Problem Description
Given a sorted (non‐decreasing) integer array and an integer k, determine whether you can partition all the elements into one or more disjoint subsequences such that each subsequence is strictly increasing and has length at least k.
Key Insights
- The array is already sorted, so any subsequence picked by selecting one element from different groups remains increasing.
- Duplicate values cannot be in the same increasing subsequence; they force you to “branch” into separate subsequences.
- The minimum number of subsequences needed is forced by the maximum frequency of any element.
- Using a greedy method to extend an existing subsequence (one whose last element is strictly smaller than the current number) minimizes the number of subsequences and maximizes their lengths.
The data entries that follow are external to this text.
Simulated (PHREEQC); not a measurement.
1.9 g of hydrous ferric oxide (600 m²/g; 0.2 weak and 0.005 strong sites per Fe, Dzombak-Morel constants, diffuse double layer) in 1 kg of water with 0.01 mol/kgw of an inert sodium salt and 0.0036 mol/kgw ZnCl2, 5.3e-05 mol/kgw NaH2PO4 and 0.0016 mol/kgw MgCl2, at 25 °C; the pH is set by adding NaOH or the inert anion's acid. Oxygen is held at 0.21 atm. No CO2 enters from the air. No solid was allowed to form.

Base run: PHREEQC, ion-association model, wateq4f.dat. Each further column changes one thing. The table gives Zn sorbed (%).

- In the end, every subsequence must have reached length k; if any is shorter, the partition is invalid.
Space and Time Complexity
Time Complexity: O(n log n) – where n is the length of the array; each element is processed with a heap operation. Space Complexity: O(n) – for storing the subsequences in the heap.
Solution
We simulate the partition process using a min-heap (or priority queue) that tracks the current subsequences. Each subsequence is represented by a pair: (last_element, current_length). As we iterate through the array, if the smallest subsequence (by last element) can be extended (i.e. its last element is less than the current number), we extend it by pushing the updated pair back into the heap. Otherwise, we start a new subsequence with the current number. Finally, we check every subsequence’s length – if any subsequence is shorter than k, we return false; otherwise, true. This greedy strategy produces a partition with as few subsequences (hence as long as possible) as necessary, giving the best chance for all subsequences to meet the length requirement.